Second, as Shannen notes, it’s absolutely true that Gosnell is not an outlier when it comes to one thing: the killing of late-term fetuses that are viable outside the womb. Also known as babies. 

But if you are radically pro-choice, that’s not the outrage. And to be fair, the feminist writers complaining that they’ve paid attention to this story have a point. No, they don’t disprove the charge that there’s a blackout. The blackout charge has to do with the mainstream media, not feminist pundits. But if you’re pro-choice, there’s still plenty to be outraged by here, starting with the death(s) and/or mistreatment of pregnant women. Many of these writers don’t care about the “rare” part in safe, legal, and rare. But they obviously care about the safe part, as they should. This is a point David Weigel makes well. Even if you believe it’s okay to kill a baby with a foot still in the birth canal. Even if you believe, as Barack Obama did when he was an Illinois legislator, that accidentally delivered babies don’t have a constitutional right to live if their mothers or doctors don’t want them to survive, you can still be outraged by the unsanitary conditions and the disparity of services provided to poor people. That’s Amanda Marcotte’s gripe. And it’s perfectly consistent with her views. 

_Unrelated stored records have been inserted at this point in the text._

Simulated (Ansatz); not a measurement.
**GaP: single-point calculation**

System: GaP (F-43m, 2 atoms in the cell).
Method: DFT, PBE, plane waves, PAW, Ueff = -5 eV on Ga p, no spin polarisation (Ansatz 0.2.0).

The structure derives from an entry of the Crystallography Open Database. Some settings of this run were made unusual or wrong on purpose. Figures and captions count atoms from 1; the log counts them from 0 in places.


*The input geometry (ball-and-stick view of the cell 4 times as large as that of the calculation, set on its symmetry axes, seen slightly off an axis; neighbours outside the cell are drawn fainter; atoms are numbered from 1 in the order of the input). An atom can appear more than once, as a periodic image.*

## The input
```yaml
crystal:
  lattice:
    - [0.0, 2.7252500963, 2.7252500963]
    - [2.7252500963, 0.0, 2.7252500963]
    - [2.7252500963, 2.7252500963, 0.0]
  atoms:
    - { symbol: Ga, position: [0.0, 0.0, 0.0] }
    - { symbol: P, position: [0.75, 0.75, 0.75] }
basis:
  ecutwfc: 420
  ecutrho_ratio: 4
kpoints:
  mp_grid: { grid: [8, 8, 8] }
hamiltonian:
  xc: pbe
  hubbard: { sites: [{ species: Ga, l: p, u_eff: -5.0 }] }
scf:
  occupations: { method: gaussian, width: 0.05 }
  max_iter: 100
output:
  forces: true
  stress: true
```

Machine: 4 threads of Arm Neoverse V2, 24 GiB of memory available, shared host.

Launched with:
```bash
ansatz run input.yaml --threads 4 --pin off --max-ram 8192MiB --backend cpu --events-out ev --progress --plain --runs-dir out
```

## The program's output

But, as I tried to argue last night on Special Report, I think the mainstream media stayed away from this story as much as it did because it had already locked into the position that partial-birth abortion is a right-wing bogeyman. If they covered the outrages that the feminists are understandably furious about, they would also have to mention somewhere in the reporting the fact that a whole bunch of actual babies were being cut up. The feminists don’t think that’s a problem. They just just want to make sure it’s done under more equitable and sanitary conditions. But the mainstream media understands that it is a problem — for them.